ORDER :- In this petition under Arts. 132 and 133 of the Constitution, I am requested to certify that this is a fit case for appeal to the Supreme Court. The petitioners had applied to this Court under Art. 226 for issue of a writ against the State of Himachal Pradesh and the Administrator, Municipal Committee, Nahan, directing respondent No. 1 to withdraw an order under S. 238 of the Punjab Municipal Act, as applied to Himachal Pradesh, superseding the Nahan Municipal Committee and appointing respondent No. 2 as Administrator thereof. For reasons stated in this Courts order dated 2-9-1955, since reported in - R.L. Gupta v. State of Himachal Pradesh. 1955 Him-P 7 (A), that petition was rejected. In doing so, I had remarked that while a member could not be removed from the Committee without notice and the communication of the reasons for his proposed removal as well as the grant of an opportunity to tender his explanation (vide S. 16, of the Punjab Municipal Act, which has been applied to Himachal Pradesh), a similar procedure had not been laid down by the Act, where the entire Committee is superseded under S. 238 of the Act. I had further pointed out that the bone of contention between the parties was whether the Committee had or had not persistently made default in the performance of its duties and similarly whether it had or had not abused its powers. Following an earlier ruling of this Court, reported in - Ramesh Chandra v. State of Himachal Pradesh, 1955 Him-P 11 (AIR V 42) (B), I had pointed out that the matter at issue could not be disposed of summarily in a writ petition, since no finding could be arrived at without recording the evidence of the parties. 2. Learned counsel for the petitioners urged that the principles of natural justice required that before the Committee was superseded on the grounds mentioned above, the members thereof should have been given an opportunity of answering the charges levelled against them. In this connection, he urged that the supersession of a Committee was a more drastic step than the removal of an individual member. This may be so. It may be desirable that before a Committee is superseded, it should be given an opportunity of clearing its position.

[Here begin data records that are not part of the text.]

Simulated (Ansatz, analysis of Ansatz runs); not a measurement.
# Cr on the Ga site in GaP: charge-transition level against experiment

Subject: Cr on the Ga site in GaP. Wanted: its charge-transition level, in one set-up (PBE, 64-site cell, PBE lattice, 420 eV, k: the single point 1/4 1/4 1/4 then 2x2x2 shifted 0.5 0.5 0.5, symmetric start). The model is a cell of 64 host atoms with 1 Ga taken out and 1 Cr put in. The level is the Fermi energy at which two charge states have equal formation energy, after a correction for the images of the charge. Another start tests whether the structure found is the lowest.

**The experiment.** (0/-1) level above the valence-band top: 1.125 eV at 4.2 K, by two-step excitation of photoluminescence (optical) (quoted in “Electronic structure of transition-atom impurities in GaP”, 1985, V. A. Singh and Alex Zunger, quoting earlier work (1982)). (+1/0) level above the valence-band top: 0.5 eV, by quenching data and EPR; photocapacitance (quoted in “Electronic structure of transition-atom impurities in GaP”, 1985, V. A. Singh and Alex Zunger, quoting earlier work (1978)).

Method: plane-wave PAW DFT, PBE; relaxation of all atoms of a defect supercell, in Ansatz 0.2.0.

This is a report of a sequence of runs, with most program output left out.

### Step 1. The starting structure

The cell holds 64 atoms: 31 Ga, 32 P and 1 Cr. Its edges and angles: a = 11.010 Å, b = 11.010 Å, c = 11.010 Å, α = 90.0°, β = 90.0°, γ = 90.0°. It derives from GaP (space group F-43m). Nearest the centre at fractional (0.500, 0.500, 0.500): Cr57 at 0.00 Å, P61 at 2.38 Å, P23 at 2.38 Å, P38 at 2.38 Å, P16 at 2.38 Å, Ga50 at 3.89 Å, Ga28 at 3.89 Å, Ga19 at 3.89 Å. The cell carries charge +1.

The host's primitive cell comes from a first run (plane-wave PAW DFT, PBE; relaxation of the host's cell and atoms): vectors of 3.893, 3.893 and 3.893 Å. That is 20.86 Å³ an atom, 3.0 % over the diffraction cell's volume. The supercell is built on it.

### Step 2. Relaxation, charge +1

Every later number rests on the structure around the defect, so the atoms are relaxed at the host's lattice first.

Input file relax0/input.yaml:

In this connection, he urged that the supersession of a Committee was a more drastic step than the removal of an individual member. This may be so. It may be desirable that before a Committee is superseded, it should be given an opportunity of clearing its position. The Act, as it stands, however, while making it obligatory for the Government to give prior notice to a member before removing him has not made a similar provision in the case of the supersession of the entire Committee. This may be a lacuna in the law, which, obviously, can be remedied only by the Legislature. The Court has to administer the law as it stands and not on the basis of what it considers it should be, 3. Learned counsel cited an earlier decision of this Court reported in - State of Himachal Pradesh v. Chamba Valley Transport Ltd., 1953 Him-P 77 (AIR V 40) (C), wherein my learned predecessor, following - Subba Rao v. Veeraju, 195X Mad 969 (AIR V 38) (D) granted a certificate under Art. 132(1) of the Constitution. There, the question arose whether the provisions of Art. 19 of the Constitution were retrospective in their application. Therefore, my learned predecessor rightly remarked that this involved a substantial question of law as to the interpretation of the Constitution. In the present case, however, no such question arises. Learned counsel based his argument mainly on what he called "principles of natural justice". In my opinion, however, it is not possible to go beyond the scope of the Statute by having recourse to notions of principles of natural Justice. In - Subba Rao v. Noony, 1951 Mad 969 (AIR V 38) (D), a Full Bench of that High Court held that : "Any question of law affecting the rights of parties substantially would not by itself be a substantial question of law. An important or difficult question would, of course, be a substantial question; but even if a question is not important or difficult, if there is room for reasonable doubt or difference of opinion on the question, then it would be a substantial question of law within the meaning of Art. 133 of the Constitution of India. A substantial question of law need not be a question of general importance. It is sufficient if it arises between the parties.
A substantial question of law need not be a question of general importance. It is sufficient if it arises between the parties. This, however, does not mean that every question of law, as between the parties, is a substantial question of law." In the present case, as already remarked, the Punjab Municipal Act does not provide for issue of notice to the Committee and recording its explanation before superseding it. Consequently, the order of supersession under S. 238 of the Punjab Municipal Act cannot summarily be vacated on that score. As regards the merits of the dispute, obviously, they could be gone into only in a regular suit after recording the evidence of the parties. Learned counsel suggested that a regular suit would mean considerable expenditure of money and time. This may be so but that circumstance alone would not entitle the present petition to succeed. Consequently, I reject the petition. Application rejected.